In Harlots, Hussies, and Poor Unfortunate Women, Edith M. Ziegler recounts the history of British convict women involuntarily transported to Maryland in the eighteenth century.
Great Britain's forced transportation of convicts to colonial Australia is well known. Less widely known is Britain's earlier programme of sending convicts - including women - to North America. Many of these women were assigned as servants in Maryland. Titled using Basing much of her powerful narrative on the experiences of actual women, Ziegler restores individual faces to women stripped of their basic freedoms. She begins by vividly invoking the social conditions of eighteenth-century Britain, which suffered high levels of criminal activity, frequently petty thievery. Contemporary readers and scholars will be fascinated by Ziegler's explanation of how gender-influenced punishments were meted out to women and often ensnared them in Britain's system of convict labour.
Ziegler also clearly describes the methods and operation of the convict trade and sale procedures in colonial markets. Readers will travel with her to the places where convict servants were deployed and will come to understand the role these women played in colonial Maryland and their contributions to the region's society and economy. Ziegler's research also sheds light on escape attempts and the lives that awaited those who survived servitude.

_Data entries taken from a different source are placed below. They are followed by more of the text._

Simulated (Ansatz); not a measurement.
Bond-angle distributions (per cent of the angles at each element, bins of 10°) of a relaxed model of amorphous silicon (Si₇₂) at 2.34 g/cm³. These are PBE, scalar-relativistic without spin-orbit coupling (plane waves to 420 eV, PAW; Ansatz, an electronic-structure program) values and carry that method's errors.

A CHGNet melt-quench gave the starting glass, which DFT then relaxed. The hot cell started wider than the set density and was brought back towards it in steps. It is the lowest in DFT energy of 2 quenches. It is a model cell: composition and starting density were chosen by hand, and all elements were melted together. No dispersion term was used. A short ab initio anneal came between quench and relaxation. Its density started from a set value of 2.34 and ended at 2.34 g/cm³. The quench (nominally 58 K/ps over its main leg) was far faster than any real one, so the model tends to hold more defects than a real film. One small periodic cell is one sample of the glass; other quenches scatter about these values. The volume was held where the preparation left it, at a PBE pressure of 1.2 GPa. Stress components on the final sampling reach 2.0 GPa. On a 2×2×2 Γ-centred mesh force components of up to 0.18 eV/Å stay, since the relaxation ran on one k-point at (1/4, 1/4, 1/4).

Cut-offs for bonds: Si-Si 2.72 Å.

Mostly illiterate, convict women left few primary sources such as diaries or letters in their own words. Ziegler has masterfully researched the penumbra of associated documents and accounts to reconstruct the worlds of eighteenth-century Britain and colonial Maryland and the lives of these unwilling American settlers. In illuminating this little-known episode in American history, Ziegler also discusses not just the fact that these women have been largely forgotten, but why. Harlots, Hussies and Poor Unfortunate Women makes a valuable contribution to American history, women's studies, and labour history.
Australian historian Edith M. Ziegler is an adjunct lecturer in the School of Humanities at the University of New England in Australia. She is the author of Schools in the Landscape: Localism, Cultural Tradition and the Development of Alabama's Public Education System, 1865-1915.